Case study

How GDS used machine learning to make GOV.UK more accessible

Learn how the Government Digital Service used classification and natural language processing to make GOV.UK more accessible.

This guidance is part of a wider collection about using artificial intelligence (AI) in the public sector.

AI technique and application used

  • classification
  • natural language processing (NLP)

Objective

The UK’s Government Digital Service (GDS) wanted to make information on GOV.UK more accessible to users.

Situation

GDS had designed a taxonomy to organise information locally but the process of tagging content was resource-intensive. It needed engagement with publishers in other government departments, which was time-consuming. GDS wanted to find a way to do this activity in a more time-efficient and cost-effective way. GDS had 100,000 untagged pages, which they needed tag to around 210 sub-branches.

Action

The GDS data science team embedded staff in the existing team responsible for tagging content, working with them to build a supervised machine learning model to solve this problem.

The model used 3 data sources:

  • the taxonomy tree structure and all the sub-branch levels
  • a sample of GOV.UK pages that GDS had already tagged and organised into sub-branches
  • more pages that were not tagged or organised at all

The GDS team trained the model on the pages they had already tagged to recognise patterns in the page contents.

They used NLP to make the text content on the page machine readable.

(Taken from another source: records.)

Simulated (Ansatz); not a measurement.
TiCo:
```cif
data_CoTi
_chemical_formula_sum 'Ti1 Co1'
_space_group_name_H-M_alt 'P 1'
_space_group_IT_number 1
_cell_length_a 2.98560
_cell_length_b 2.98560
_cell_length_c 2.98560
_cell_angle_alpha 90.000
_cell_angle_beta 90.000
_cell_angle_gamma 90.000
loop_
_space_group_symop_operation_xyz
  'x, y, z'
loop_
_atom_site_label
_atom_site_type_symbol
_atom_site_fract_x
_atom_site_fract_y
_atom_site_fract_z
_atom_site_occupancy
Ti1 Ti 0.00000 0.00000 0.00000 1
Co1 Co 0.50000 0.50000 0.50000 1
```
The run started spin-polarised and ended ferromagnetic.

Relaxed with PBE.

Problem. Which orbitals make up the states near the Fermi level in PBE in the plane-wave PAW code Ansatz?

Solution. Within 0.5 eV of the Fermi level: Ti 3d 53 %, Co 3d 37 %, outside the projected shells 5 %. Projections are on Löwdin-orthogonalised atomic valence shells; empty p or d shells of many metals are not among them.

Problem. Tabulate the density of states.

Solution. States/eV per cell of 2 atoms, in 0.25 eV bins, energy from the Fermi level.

They then used these results alongside the page metadata (such as date published and department) to learn patterns. These patterns could predict where the untagged pages would best fit in the sub-branches.

Impact

The final model, a deep learning convolutional neural network, was able to provide tags to 96% of existing content and suggest tags to new content with high accuracy. GDS predicted the original task might last years, but with machine learning this reduced to under 6 months and was a relatively quick and easy solution for GOV.UK and publishers across government.